Appellant was tried by a judge sitting without a jury and was convicted of theft by deception. Post-verdict motions were denied and appellant was sentenced to two years probation and ordered to pay restitution and costs. The issue on this appeal is whether evidence was sufficient to sustain the conviction.
Viewed in the light most favorable to the Commonwealth as the verdict winner, see Commonwealth v. Burton, 450 Pa. 532, 301 A.2d 599 (1973), the evidence was as follows: On May 5,1975, Dorothy and Leo Wincek entered into a written contract with appellant, trading as Overbrook Construction Co., under which appellant agreed for the sum of $3322 to build an addition to the rear of the Wincek residence. An initial payment of $1,017 was made to appellant. He purchased some materials and had his workers dig and put in a footer and put up a floor on stilts. No foundation was laid, and after the floor was put up, appellant did not return to *413complete the work. The expenses he incurred for the work that he did complete amounted to $337. The Winceks repeatedly called appellant to ask him to complete the work, but he never returned their calls. The Winceks finally hired another contractor who completed the work at an additional cost.
In deciding a sufficiency of evidence claim we view the evidence and all the reasonable inferences arising from it in the light most favorable to the Commonwealth and then ask whether it was sufficient to prove beyond a reasonable doubt that the defendant is guilty of the crimes of which he has been convicted. See Commonwealth v. Steward, 263 Pa.Super. 191, 198-200, 397 A.2d 812, 815-16 (1979). Even when viewed in accordance with this principle, it is clear that the evidence in this case was not sufficient to sustain the conviction.
Theft by deception is defined in pertinent part as follows:
(a) Offense defined. — A person is guilty of theft if he intentionally obtains or withholds property of another by deception. A person deceives if he intentionally:
(1) creates or reinforces a false impression, including false impressions as to law, value, intention or other state of mind; but deception as to a person’s intention to perform a promise shall not be inferred from the fact alone that he did not subsequently perform the promise; 18 Pa.C.S. § 3922 (emphasis added).
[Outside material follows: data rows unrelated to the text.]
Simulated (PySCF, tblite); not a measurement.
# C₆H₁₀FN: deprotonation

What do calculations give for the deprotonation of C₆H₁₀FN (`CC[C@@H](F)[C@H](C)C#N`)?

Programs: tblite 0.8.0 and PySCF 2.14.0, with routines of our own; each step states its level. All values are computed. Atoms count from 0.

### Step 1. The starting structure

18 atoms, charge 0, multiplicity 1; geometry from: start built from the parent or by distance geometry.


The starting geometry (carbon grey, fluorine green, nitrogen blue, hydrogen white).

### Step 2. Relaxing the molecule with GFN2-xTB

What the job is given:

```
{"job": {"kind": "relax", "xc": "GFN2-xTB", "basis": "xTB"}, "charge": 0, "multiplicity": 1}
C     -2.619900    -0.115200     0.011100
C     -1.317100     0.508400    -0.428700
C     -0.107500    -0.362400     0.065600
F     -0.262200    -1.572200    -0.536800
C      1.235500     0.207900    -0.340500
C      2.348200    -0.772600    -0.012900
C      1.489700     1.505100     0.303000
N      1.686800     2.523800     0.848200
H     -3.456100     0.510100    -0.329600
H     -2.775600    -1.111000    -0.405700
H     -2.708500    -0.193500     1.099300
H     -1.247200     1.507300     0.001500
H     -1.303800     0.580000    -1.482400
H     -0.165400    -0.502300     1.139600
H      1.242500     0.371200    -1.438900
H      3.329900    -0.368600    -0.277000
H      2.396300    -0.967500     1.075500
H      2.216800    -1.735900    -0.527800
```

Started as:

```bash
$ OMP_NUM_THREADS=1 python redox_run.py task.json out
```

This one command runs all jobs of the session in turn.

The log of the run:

Thus in order to sustain a conviction, the Commonwealth was required to prove beyond a reasonable doubt that when appellant received the initial payment from the Winceks, he did not intend to perform his part of the contract. See Commonwealth v. Gallo, 473 Pa. 186, 373 A.2d 1109 (1977).
While it is true that appellant did not perform under the contract, this evidence alone was not sufficient to prove that he never intended to perform. Moreover, the evidence that appellant sent his workers along with some equipment and material, and had them dig and put in a footer and put up the floor at a cost of $337, does not support a finding that *414appellant never intended to perform; if anything, it more strongly supports a finding that appellant intended to perform originally but for some reason later abandoned the job.
While apparently admitting that the evidence of appellant’s actions up to the time he first abandoned the job was not sufficient to show more than mere non-performance, the lower court nevertheless held the evidence sufficient because of appellant’s later actions of refusing to return the Winceks’ calls and of failing to complete the job after he apparently had promised to do so in front of the district magistrate at his preliminary hearing. This analysis is not persuasive.1 See Commonwealth v. Gallo, supra (failure to answer complainant’s telephone calls “shows nothing”). Appellant’s actions were not the kind made criminal by section 3922. The Winceks’ claims against him are more appropriately resolved in a civil action.
Reversed.
. The lower court cited this court’s decision in the first Gallo case in support of its decision in this case. See Commonwealth v. Gallo, 236 Pa.Super. 557, 345 A.2d 747 (1975). However, the Supreme Court reversed that decision. See Commonwealth v. Gallo, 473 Pa. 186, 373 A.2d 1109 (1977), rev’g, 236 Pa.Super. 557, 345 A.2d 747 (1975).